3. Theoretical Analysis and Research Hypotheses

3.1. Direct Effects of the Digital Economy on Tourism Economic Resilience

The digital economy is profoundly reshaping the operational logic of the tourism industry. On the one hand, digital technologies break down traditional geographical and sectoral boundaries, reduce information asymmetry, and facilitate more efficient coordination and integration across the tourism industry chain. On the other hand, the digital economy promotes deep integration between tourism and other industries [35], giving rise to emerging formats such as “tourism + culture”, “tourism + health”, and “tourism + sports”. These new business models contribute to the formation of a more resilient industrial ecosystem, enhance the tourism industry’s capacity to withstand external risks, and drive the continuous innovation-driven evolution of the tourism economic system [36,37].

Moreover, the digital economy strengthens continuity across the tourism service chain before, during, and after crisis events by enabling the rapid rebalancing of supply and demand based on real-time data. For instance, big data platforms dynamically monitor environmental quality and visitor flows in scenic areas, while intelligent control systems respond promptly to pollution incidents and overcrowding risks, thereby mitigating the adverse impacts of sudden shocks on tourism ecosystems [38]. Overall, the digital economy provides a solid foundation for the tourism industry to exhibit stronger adaptive capacity in response to economic fluctuations. Based on the above analysis, the following hypothesis is proposed:

H1: 

The digital economy has a significantly positive effect on tourism economic resilience.
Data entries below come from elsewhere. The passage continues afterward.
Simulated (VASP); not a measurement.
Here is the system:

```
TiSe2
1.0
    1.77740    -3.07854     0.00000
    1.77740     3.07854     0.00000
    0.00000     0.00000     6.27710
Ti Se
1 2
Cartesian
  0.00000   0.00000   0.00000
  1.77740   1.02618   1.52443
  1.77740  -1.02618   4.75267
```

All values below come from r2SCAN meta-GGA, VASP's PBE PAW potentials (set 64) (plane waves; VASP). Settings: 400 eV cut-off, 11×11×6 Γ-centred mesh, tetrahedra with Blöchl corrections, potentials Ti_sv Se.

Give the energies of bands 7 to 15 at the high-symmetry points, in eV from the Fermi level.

3.2. Mediating Effects of the Digital Economy on Tourism Economic Resilience

From the perspective of openness, the digital economy reduces cross-border barriers to tourism activities and expands market openness [39]. In the context of cross-border tourism, the 144 h visa-free transit policy has encouraged foreign visitors to travel within China. When combined with simplified and digitalized border clearance procedures—such as paperless processing that enables travelers to complete immigration formalities using valid international travel documents and electronic boarding passes—the travel experience of international transit passengers has been substantially enhanced. These measures have expanded China’s tourism market and promoted a higher level of openness within the tourism sector. Meanwhile, a high level of openness, supported by the domestic economic circulation system, facilitates the efficient integration of domestic and international markets by attracting global resources [40]. Through learning-by-doing processes and intensified competitive effects, openness enhances tourism economic resilience. Tourism practitioners accumulate cross-cultural service experience by serving international tourists, thereby improving service quality, while competitive pressure from global peers accelerates innovation among domestic enterprises. Such positive interactions within an open environment contribute to strengthening tourism economic resilience.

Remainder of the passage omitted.